Malvina is a feminine given name derived from the Gaelic mala mhinn, meaning "smooth brow". It was invented by the 18th century Scottish poet James Macpherson. The name became popular in Scandinavia on account of Napoleon, an admirer of Macpherson's Ossianic poetry, who was the godfather of several children of Jean Baptiste Jules Bernadotte, an officer of his who ruled Norway and Sweden in the early 19th century.[1] Other names invented or popularised by Macpherson became popular in Scandinavia on account of Napoleon. For example: Fiona (invented),[2] and Oscar (popularised),[3] The Argentinian name for the Falkland Islands, Las Malvinas, is not etymologically related to Malvina, but is instead derived from the name of St Malo, a seaport in Brittany.[1]

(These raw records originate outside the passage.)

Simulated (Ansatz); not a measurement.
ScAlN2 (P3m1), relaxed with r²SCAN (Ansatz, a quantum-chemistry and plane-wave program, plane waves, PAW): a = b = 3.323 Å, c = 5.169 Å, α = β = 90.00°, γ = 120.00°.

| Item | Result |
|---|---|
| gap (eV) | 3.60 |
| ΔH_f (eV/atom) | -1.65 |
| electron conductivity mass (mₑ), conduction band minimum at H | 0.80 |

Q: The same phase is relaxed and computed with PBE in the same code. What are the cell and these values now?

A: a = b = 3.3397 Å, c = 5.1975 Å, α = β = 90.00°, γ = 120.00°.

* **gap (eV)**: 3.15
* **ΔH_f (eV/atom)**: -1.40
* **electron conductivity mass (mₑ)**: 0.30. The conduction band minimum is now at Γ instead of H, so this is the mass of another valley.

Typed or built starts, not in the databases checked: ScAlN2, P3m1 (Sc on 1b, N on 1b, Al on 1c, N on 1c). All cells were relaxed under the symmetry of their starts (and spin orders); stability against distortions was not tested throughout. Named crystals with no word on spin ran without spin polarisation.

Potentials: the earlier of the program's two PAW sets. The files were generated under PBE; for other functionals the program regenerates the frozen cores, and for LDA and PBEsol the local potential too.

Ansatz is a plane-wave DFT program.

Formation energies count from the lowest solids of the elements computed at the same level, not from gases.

Variant forms of the Malvina include: Malwine, Malvine, Malwida, Malve, Mal, and Malvin.[citation needed]

People[edit]

References[edit]

  1. ^ a b Hanks, Patrick; Hardcastle, Kate; Hodges, Flavia (2006), A dictionary of first names, Oxford Paperback Reference (2nd ed.), Oxford University Press, p. 180, ISBN 978-0-19-861060-1 .
  2. ^ Hanks, Patrick; Hardcastle, Kate; Hodges, Flavia (2006), A dictionary of first names, Oxford Paperback Reference (2nd ed.), Oxford University Press, pp. 99–100, ISBN 978-0-19-861060-1 .
  3. ^ Hanks, Patrick; Hardcastle, Kate; Hodges, Flavia (2006), A dictionary of first names, Oxford Paperback Reference (2nd ed.), Oxford University Press, p. 212, ISBN 978-0-19-861060-1 .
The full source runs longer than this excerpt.